Easy Braised Pork Shoulder

For most of my childhood, I was blessed to have a stay-at-home mom who not only strived to raise my sibling and I under a biblical worldview, but saw the importance of modeling Christ-likeness in our home. My mom was in charge of taking care of things on the home front while my dad was at work. To this day, I have no idea how she did it and I’ll probably never truly grasp the depths of her sacrifice for me until I become a mom one day. Yet I’m so thankful that she chose to be a 24/7 homemaker and perceived motherhood as a higher calling from God. Why? Because if I had to name just one person that had the most profound impact on my faith from my birth until now, one that greatly shaped how I view God and how to love others, it’d probably be my mom. So for all of you stay-at-home moms out there, thank you for being so faithful despite how hard child-rearing can really be.
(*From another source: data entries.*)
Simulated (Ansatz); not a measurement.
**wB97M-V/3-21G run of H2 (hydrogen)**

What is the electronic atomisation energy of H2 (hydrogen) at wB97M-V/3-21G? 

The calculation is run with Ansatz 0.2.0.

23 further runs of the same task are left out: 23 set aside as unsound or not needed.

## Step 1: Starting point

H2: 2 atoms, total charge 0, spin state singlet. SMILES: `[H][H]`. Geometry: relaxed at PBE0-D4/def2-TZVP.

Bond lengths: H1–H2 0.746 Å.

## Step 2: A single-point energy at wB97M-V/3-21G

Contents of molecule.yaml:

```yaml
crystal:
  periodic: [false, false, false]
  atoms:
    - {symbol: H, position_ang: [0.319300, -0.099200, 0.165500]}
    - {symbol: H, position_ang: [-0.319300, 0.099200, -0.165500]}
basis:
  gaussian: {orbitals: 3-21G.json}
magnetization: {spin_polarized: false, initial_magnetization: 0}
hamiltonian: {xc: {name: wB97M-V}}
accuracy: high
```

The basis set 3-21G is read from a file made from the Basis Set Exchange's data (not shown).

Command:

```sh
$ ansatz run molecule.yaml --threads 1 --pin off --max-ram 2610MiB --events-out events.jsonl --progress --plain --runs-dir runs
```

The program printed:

Growing up, I watched and learned a lot of typical housework from my mom. Believe it or not, I like washing dishes and cleaning the kitchen when it’s my turn to do them. I wouldn’t say that I’m anywhere near a clean freak (case in point: my messy room), but I certainly learned how to clean from my mom. Cooking was another area of daily household tasks that I really enjoyed learning with the help from my mom, even to this day.

In our house, we don’t tend to eat meat as part of the main course for most meals. To the dismay of the men in our family, my mom has this motto of “more veggies, less meat.” If we do eat meat, it’s usually ground up or diced pieces, mixed in with some kind of vegetables. Usually. We tend to save meat as an entrée for special occasions and events, or buy it only when there’s some irresistible sale at the market. Once in a while, my mom will make 高昇排骨 “gao sheng pai gu,” which means ascending pork spare ribs in literal translation. Sounds weird, right?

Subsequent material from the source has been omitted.